So, spam. I knew I’d end up with a fair amount of it on this blog, which is why comments are all moderated. It doesn’t really bother me that much anymore, as I’ve just accepted it as a fact on the Internet. So the fact that I’m getting comment spam doesn’t aggravate me – once The Googles had crawled my site, I knew I’d be getting spam.

Sure, the comment spam is stupid – I mean, they make it as generic as possible in order to get it through spam filters, after all, so it reads like some air-headed ditzy human decided to post something just to make himself or herself look like he/she’s participating.

No, the part that pisses me off are the typos.  Intentional typos, that is.

Screenshot of comments

Read those.  Read them carefully.  Each one of these were obviously from the same spam engine, as they all have the same things in common.

  1. They all make as generic of a comment as possible.
  2. They all use generally proper English grammar – probably above that of the average commenter on any particular popular website.
  3. All of their comments have two clauses – either two independent clauses, one independent and one dependent clause, or one independent clause and one interjection.
  4. All of them have a typo no human would be likely to make.

What do I mean by the last one?  Use the four above screenshotted spam posts as examples.

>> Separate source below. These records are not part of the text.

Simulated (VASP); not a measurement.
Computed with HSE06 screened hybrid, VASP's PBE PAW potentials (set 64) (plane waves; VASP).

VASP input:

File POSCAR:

  1. “Supreoir” vs. “Superior”.  Two transpositions in the same word, and a word that isn’t very common for standard speech.  This is probably the most “possible” of the typos mentioned in here, and even then they are flawed.  Both of them are unlikely to be made in the same sentence because they’re on the same side of the keyboard – that is, you aren’t making a typo because of hitting a key with one hand a smidge to early, or even hitting it in a wrong key order.  Have you ever noticed that you’ll typo the word “pre” as “per”?  Most people, assuming they aren’t hunt-n-peck style typers, are used to hitting keys with fingers starting with the outermost fingers (pinkies) and going in toward index fingers; meaning you’re far more likely to type “per” as “pre” than the other way around.
    Since “Superior” isn’t that common of a word, chances are that someone that didn’t know how to spell it would just choose a different word – especially due to the awkward phrasing.  Obviously not human, they FAIL the Turing test.
  2. “Wheoevr” vs. “Whoever”.  Roaming letter typo; moving a letter from the end of the compound word to the beginning.  How the HELL would a human screw that one up that badly?  It is a compound word consisting of two very common words.  If someone were that bad at spelling, chances are they would have misspelled “article” before “whoever”.  Turing test FAIL.
  3. “Srtighat” vs. “Straight”.  Okay, this one is just bizarre – one letter transposition (‘t’ <-> ‘r’) and one roaming letter (the ‘a’ needs to be moved to the third letter in).  If it weren’t for context in that comment, I’d probably never figure out what the hell they were trying to say.  To be fair, “srtaight” is actually a fairly typical typo, but who the hell would move the ‘a’ to make a ‘ghat’ sound at the end and somehow not misspell “sensible”?  Once more, FAIL.
  4. “Thgouht” vs. “Thought”.  Yet another roaming letter situation, but they roamed the wrong letter.  Someone capable of spelling ‘thought’ would NEVER move that ‘g’, as that’s a hard constant in that word once you move it.  “Thought” may be a word commonly misspelled, but definitely not by spelling it like that.  At least this comment didn’t use any other hard-to-spell words, but still an obvious bot.  FAIL.

Come on spammers, you can do better than that!